In a 10-team league , those three teams are bound to meet somewhere, so they can’t all get maximum points every week. First game this weekend is the Melbourne derby. I rest my argument.
Realistically the Jets could not pick up another point and be highly likely/almost certain to finish top four, but that scenario won’t eventuate, because their form has been excellent for 21 rounds, and they clearly deserve to be sitting in second place.
Truth is the Jets are averaging almost two points per game this season, and anything remotely close to that output over the remaining games will secure second spot with games to spare.
And the cunning, canny Scotsman at the helm of the Jets knows that better than anyone, and has done for weeks.
Do you reckon a glass of quality red might possibly have hit the ceiling in the Merrick household when Adam Taggart punched his winning header for Perth over the line against Melbourne City in the 96th minute late Saturday night?
Sydney FC took care of the Wanderers comfortably on Sunday night, despite their midweek trip to China. Having dropped only 11 points in 21 games, they thoroughly deserve the minor premiership they will lift.
The top two teams in the land meet at McDonald Jones Stadium on Saturday, perhaps disappointingly in the scheduled early fixture, and the approach of the respective coaches to this game will be intriguing.
Sydney coach Graham Arnold has complete faith in his players, their understanding of his preferred system and style, and hates losing at any time.
He will juggle that thought with the busy schedule that FC face, and the very real possibility that his team will face the Jets at the big dance in early May.
Does he go with his best 11, trying to claim the premiers plate ASAP, strike a psychological blow against a likely challenger, and chase points records while maintaining momentum? Or does he rotate a few?
My hunch is he will go with his best available side, and try to make a statement. Almost everyone in football could name his perspective grand final starting 11, without hesitation, and such is Arnold’s faith in that group, he doesn’t mind one bit.
I will be fascinated to see how the Jets set up in this contest, and acknowledge that the result of the Melbourne derby the night before might have some influence on Merrick‘s approach.
Let’s assume that deep down Ernie feels that history and form suggest the very real likelihood of one finals game at home before a grand final appearance, most likely against Sydney FC.

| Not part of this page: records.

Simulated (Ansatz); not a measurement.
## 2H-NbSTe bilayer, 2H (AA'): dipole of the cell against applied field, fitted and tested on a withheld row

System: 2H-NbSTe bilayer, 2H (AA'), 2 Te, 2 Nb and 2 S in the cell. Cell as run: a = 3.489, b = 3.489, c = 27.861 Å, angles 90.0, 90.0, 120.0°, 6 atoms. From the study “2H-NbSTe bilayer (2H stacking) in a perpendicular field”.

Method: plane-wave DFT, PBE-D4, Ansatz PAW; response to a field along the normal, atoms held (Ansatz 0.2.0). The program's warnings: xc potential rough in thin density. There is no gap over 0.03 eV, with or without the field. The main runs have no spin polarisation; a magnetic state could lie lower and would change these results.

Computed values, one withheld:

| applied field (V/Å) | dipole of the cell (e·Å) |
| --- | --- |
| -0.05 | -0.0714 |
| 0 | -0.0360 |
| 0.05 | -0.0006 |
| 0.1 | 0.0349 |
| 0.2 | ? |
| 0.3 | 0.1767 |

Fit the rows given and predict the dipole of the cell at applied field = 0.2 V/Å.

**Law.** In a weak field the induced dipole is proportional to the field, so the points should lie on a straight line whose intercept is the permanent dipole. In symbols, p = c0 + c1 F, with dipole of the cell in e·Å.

I’d imagine in his mind Merrick has a plan to beat Sydney, a slightly different approach, with perhaps an element of surprise or shock.
Why? Because in a business-as-usual approach, Sydney have too many good players and will find a way.
Does Merrick risk exposing any such plan eight weeks or so away from its possible implementation? Has a plan been hatched yet?
Does he, assuming Melbourne City don’t get maximum points in the derby, just rev his best possible side up, and encourage them to have a red-hot go, using their normal plan and formation?
In my mind he has the wriggle room to do what he wants.
I am almost sure that two more wins and a draw from the final six rounds will secure second spot, and I think Merrick will have faith in the squad to pick up those points.
I guess my point is that Sydney’s record over the past two seasons suggests you are infinitely more likely to beat them once in a season, than twice. Would you try and save that moment, that performance, that plan for grand final day?
The other major factor to consider is the toll that playing on a hot, very humid Brisbane afternoon last Saturday on a pitch that had absorbed almost a foot of rain in the previous 48 hours exacts.
Certainly Sydney played a day later, but that was on a very wet surface in cooling rain. Those who have experienced those clammy conditions in Brisbane, where the heat is beaming down on you, but also extremely evident in the moisture coming up through the pitch, will tell you it can be very taxing.
You probably couldn’t wish for a better opponent, a one versus two clash, to coincide with celebrations of 40 years of football in various national competitions, and the 10-year anniversary of the region’s only national title, taking place this weekend.
The good news for Ernie is that if he hasn’t quite worked out how to beat Sydney FC, there will be 60 or 80 of the more outgoing attendees at the Men of football luncheon on Friday more than willing to explain their expert theories!
Don’t let that deter you from your role as guest speaker Ernie. I am sure you will be received by a very appreciative and happy crowd.
As will the players on Saturday, in what should be, regardless of possible player rotations, and perhaps a slight chance of coy tactical approaches, a game worthy of the two best teams in the A-League.